Cognos contains many components that make up the entire Cognos suite.
The starting point is the meta data designer, which is Framework Manager.
Framework manager allows you to pull in database tables from any type of database, this is referred to as the ‘Database Layer’. Then you create the Business Layer where you update the column names with ‘business names’ and remove the geek speak or database names. You can also include data transformations and table joins in this layer. Finally you create the Presentation Layer that points to the Business Layer. The presentation layer is usually the only layer that is published in the Cognos package.
Cubes contain data hierarchies and time dimensions to allow a report consumer to ‘click and drag’ the data elements that they want to analyze to their reports.
Transformer is the product that allows you to pull large amounts of data together, to allow clients to slice and dice their data any way that they want. Report Studio allows for sophisticated reporting. Each of these is valuable; there is not just one that is more valuable than the other.
We developed sophisticated reports in the fundraising area, which pulls in data from many different databases and presents graphs, charts and summary financial information over any time period that the person wants to see. This set of reports are run or used on average 15,000 times per month by hundreds of end users.
Another example is building financial data using cubes. The cubes contain 11+ years of financial data and we have the add-in for Microsoft Excel, which allows end users to build their own ad-hoc reports for trending and analysis.
Right now, we are in the midst of implementing a brand new version of Cognos, named Cognos Analytics. This version is very, very different from prior versions. We are finding ‘undocumented features’ on a daily basis and reporting issues to IBM. We are working thru the issues, but it is very stressful on us, finding out functionality that was in the previous release but is missing now in Cognos Analytics version 11.
Here are just a few examples of issues that we are facing as of today! We have identified other issues, which have been resolved or we have workarounds.
- In our CA production environment, we imported reporting content that included saved output of financial reports. The saved output did NOT import and therefore users will not be able to pull up the reports in production! This works in our other CA environments, but failing in production!
When you have a saved output report that contains links to drill thru reports and you want to open them in a new browser window, it fails! You have to go in and modify the reports to open in the same window, so now the user cannot see the original report that they clicked on.

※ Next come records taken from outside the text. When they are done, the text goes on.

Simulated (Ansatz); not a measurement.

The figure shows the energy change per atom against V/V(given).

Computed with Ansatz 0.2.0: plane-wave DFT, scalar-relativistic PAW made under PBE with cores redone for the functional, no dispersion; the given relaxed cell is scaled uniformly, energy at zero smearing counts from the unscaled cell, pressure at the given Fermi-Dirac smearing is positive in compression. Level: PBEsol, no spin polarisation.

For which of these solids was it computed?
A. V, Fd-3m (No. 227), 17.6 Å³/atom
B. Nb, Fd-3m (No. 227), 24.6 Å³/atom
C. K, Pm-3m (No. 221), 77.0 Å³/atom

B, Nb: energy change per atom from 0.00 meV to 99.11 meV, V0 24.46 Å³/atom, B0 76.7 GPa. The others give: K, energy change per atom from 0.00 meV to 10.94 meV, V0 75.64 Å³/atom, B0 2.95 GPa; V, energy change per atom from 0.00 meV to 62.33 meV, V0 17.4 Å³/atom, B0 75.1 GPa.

You also lose the ability to export reports to Excel or PDF when you have drill thrus to a new window.
If you run a report, have it emailed out and you attach a link to the report in the email, it fails only in our production environment.
The Search and Select prompt fails on the prompt page.
I have used it since 2005, so 11 years now.
The product is stable, but we continue to find issues due to the product’s newness.
The product is very scalable and can support thousands of end users. HUGE companies are using this product.
I rate technical support with a 8-9/10. We occasionally need to escalate issues to senior technical support.
I was an independent consultant and have used competing products; they all have their quirks. Here at the university, we for the most part use Cognos.
The initial setup can be complex for large organizations; for smaller companies, it is easier.
For the university, Cognos is very competitive, because IBM offers huge discounts to higher education. My advice would be to work with an IBM business partner.
Cognos was already installed here when I was hired. The university hired me for my experience.
Hire an experienced business partner, who can provide ongoing support and training.